A few quick thoughts on the 2010 Gifford Hirlinger Malbec from Walla Walla.
Gifford Hirlinger was founded in 2001 by Mike and Melissa Berghan. The name Gifford Hirlinger comes from joining the surnames of relatives who settled in Walla Walla in the 1800s. The Berghans purchased a vineyard with the original goal of only selling grapes to nearby wineries. However, they soon found themselves bitten by the winemaking bug with their first vintage released in 2003.
In Washington Wines, Paul Gregutt describes Gifford Hirlinger as an “under-the-radar, soon-to-be-rising” star in Washington, noting their focus on estate-grown fruit.
The 2010 estate Malbec comes from a 1.38-acre block of their sustainably farmed Foggy Vineyard (GH-1), which is one of 3 estate vineyards of Gifford Hirlinger–Stephanie Marie (GH-2) and MarieGlen being the other two.
Located right on the border of Washington and Oregon, along Stateline road (the namesake of a blend that Gifford Hirlinger does that frequently features Malbec), the soils of the vineyard are a mix of coarse and fine silt loams.
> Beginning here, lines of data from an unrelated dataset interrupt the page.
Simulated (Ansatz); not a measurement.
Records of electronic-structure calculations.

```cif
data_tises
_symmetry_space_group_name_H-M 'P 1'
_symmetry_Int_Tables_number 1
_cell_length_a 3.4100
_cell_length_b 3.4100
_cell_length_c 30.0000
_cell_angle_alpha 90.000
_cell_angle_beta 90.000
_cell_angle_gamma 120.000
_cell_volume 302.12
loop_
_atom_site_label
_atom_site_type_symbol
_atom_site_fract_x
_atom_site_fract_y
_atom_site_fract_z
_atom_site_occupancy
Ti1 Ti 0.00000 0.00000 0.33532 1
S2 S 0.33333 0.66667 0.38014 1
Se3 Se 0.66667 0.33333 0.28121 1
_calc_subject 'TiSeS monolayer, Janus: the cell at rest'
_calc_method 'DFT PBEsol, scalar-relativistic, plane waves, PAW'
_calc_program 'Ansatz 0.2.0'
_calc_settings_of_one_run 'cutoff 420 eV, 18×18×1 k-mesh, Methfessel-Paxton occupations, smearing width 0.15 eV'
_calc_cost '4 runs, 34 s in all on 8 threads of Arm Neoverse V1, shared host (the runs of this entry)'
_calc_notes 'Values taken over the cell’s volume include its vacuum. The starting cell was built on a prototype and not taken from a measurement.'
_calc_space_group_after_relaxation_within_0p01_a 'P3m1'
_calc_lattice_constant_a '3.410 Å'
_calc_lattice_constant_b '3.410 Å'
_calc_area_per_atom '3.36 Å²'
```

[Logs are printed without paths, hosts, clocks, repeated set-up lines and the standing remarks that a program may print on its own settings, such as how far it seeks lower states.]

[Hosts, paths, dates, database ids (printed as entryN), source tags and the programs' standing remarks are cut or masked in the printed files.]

The wine spent 18-23 months aging in 50% new oak with around 100 cases made.
Medium intensity nose. A mix of dark fruits that aren’t very defined with much more dominant black pepper spice and forest-floor earthiness.
On the palate, those dark fruits come through and get a little more defined as dark berry notes. The black pepper spice is still prevalent and plays well with a dark chocolate element that emerged. Medium-plus acidity still has some freshness that is much needed to balance the weighty dark fruit. Medium tannins at this point are smooth and silky.
This wine is holding up pretty well for a 7+-year-old fruit-forward Malbec. It’s clear that it is a little past its peak, but the pepper spice notes and fresh acidity give it some character.
At $32-36, you are paying for the premium of a Walla Walla estate Malbec compared to Argentina, but this is a well-made example.